Removing that qualification does banish the utility monster. If the utility monster gets greater utility from dollars than someone else (let’s say nematodes), but is still subject to diminishing marginal returns (at a slower rate than nematodes), then the utilitarian result is to start giving dollars to the utility monster until its utility-per-dollar has diminished enough to match the starting utility-per-dollar of the nematodes, and then to give to both the utility monster and the nematodes in a proportion which keeps them at the same rate. The “utility monster” has ceased to be a utility monster because it no longer gets everything. It still gets more, of course, but that’s the equivalent of deciding that the starving person gets the food before the full person.
The “utility monster” has ceased to be a utility monster because it no longer gets everything. It still gets more, of course, but that’s the equivalent of deciding that the starving person gets the food before the full person.
This sounds like it could be almost as repugnant as a utility monster that gets literally everything, depending on precisely how much “more” we’re talking about.
Edit: if I were the kind of person who found utility monsters repugnant, that is. I’d already dissolved the “OMG what if utility monsters??” problem in my own mind by reasoning that the repugnant feeling comes from representing utility monsters as black boxes, stripping away all of the features of theirs that make it intuitively obvious why they generate more utility from the same inputs. Put another way, the things that make real-life utility monsters “utility monsters” are exactly the things that make us fail to recognize them as utility monsters. When a parent values their child’s continued existence far more than their own, we don’t call the child a “utility monster” if the parent sacrifices themselves to save their child, even though that’s exactly the child’s role in that situation.
The “utility monster” has ceased to be a utility monster because it no longer gets everything.
Can this be resolved by adding more monsters? I.e., instead of having just one utility monster on Earth, we could have a million or even 6 billion monsters (as many as there are humans). This would allow the monsters to fully benefit from consuming “everything” or at least close enough to “everything” to raise the dilemma.
Definitionally speaking, “making each human into a utility monster” is the same as not having any utility monsters at all; utility-monsterdom is a relative property of one agent with respect to the other agents in the population.

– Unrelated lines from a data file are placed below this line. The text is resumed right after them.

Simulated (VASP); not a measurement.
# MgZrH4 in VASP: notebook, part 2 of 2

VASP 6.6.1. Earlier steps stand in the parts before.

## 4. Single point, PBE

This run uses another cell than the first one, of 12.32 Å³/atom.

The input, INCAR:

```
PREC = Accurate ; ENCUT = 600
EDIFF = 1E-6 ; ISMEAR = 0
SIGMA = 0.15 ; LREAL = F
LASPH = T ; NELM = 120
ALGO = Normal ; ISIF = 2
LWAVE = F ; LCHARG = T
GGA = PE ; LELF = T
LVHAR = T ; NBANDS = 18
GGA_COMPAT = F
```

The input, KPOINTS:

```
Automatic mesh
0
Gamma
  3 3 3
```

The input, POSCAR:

I want to criticise either the idea that diminishing returns is important, or, at least, that dollar values make sense for talking about them.
Suppose we have a monster who likes to eat. Each serving of food is just as tasty as the previous, but he still gets diminishing returns on the dollar, because the marginal cost of the servings goes up.
We also have nematodes, who like to eat, but not as much. They never get a look in, because as the monster eats, they also suffer diminished utilons per dollar.
So the monster is serving the ‘purpose’ of the utility monster, but still has diminishing returns on the dollar. If we redefine diminishing returns to be on something else, I’m not sure it could be well justified or immune to this issue.
And, although humans are not an example of this sort of monster, the human race certainly is.
Removing that qualification does banish the utility monster. If the utility monster gets greater utility from dollars than someone else (let’s say nematodes), but is still subject to diminishing marginal returns (at a slower rate than nematodes), then the utilitarian result is to start giving dollars to the utility monster until its utility-per-dollar has diminished enough to match the starting utility-per-dollar of the nematodes, and then to give to both the utility monster and the nematodes in a proportion which keeps them at the same rate. The “utility monster” has ceased to be a utility monster because it no longer gets everything. It still gets more, of course, but that’s the equivalent of deciding that the starving person gets the food before the full person.
This sounds like it could be almost as repugnant as a utility monster that gets literally everything, depending on precisely how much “more” we’re talking about.
Edit: if I were the kind of person who found utility monsters repugnant, that is. I’d already dissolved the “OMG what if utility monsters??” problem in my own mind by reasoning that the repugnant feeling comes from representing utility monsters as black boxes, stripping away all of the features of theirs that make it intuitively obvious why they generate more utility from the same inputs. Put another way, the things that make real-life utility monsters “utility monsters” are exactly the things that make us fail to recognize them as utility monsters. When a parent values their child’s continued existence far more than their own, we don’t call the child a “utility monster” if the parent sacrifices themselves to save their child, even though that’s exactly the child’s role in that situation.
Re. “black box”, nice way of putting it. This post just gives an example where we can look inside the black box.
Can this be resolved by adding more monsters? I.e., instead of having just one utility monster on Earth, we could have a million or even 6 billion monsters (as many as there are humans). This would allow the monsters to fully benefit from consuming “everything” or at least close enough to “everything” to raise the dilemma.
Definitionally speaking, “making each human into a utility monster” is the same as not having any utility monsters at all; utility-monsterdom is a relative property of one agent with respect to the other agents in the population.
There are other agents in the population than humans.
(I apologize for the late reply. I didn’t check my notifications.)
I want to criticise either the idea that diminishing returns is important, or, at least, that dollar values make sense for talking about them.
Suppose we have a monster who likes to eat. Each serving of food is just as tasty as the previous, but he still gets diminishing returns on the dollar, because the marginal cost of the servings goes up.
We also have nematodes, who like to eat, but not as much. They never get a look in, because as the monster eats, they also suffer diminished utilons per dollar.
So the monster is serving the ‘purpose’ of the utility monster, but still has diminishing returns on the dollar. If we redefine diminishing returns to be on something else, I’m not sure it could be well justified or immune to this issue.
And, although humans are not an example of this sort of monster, the human race certainly is.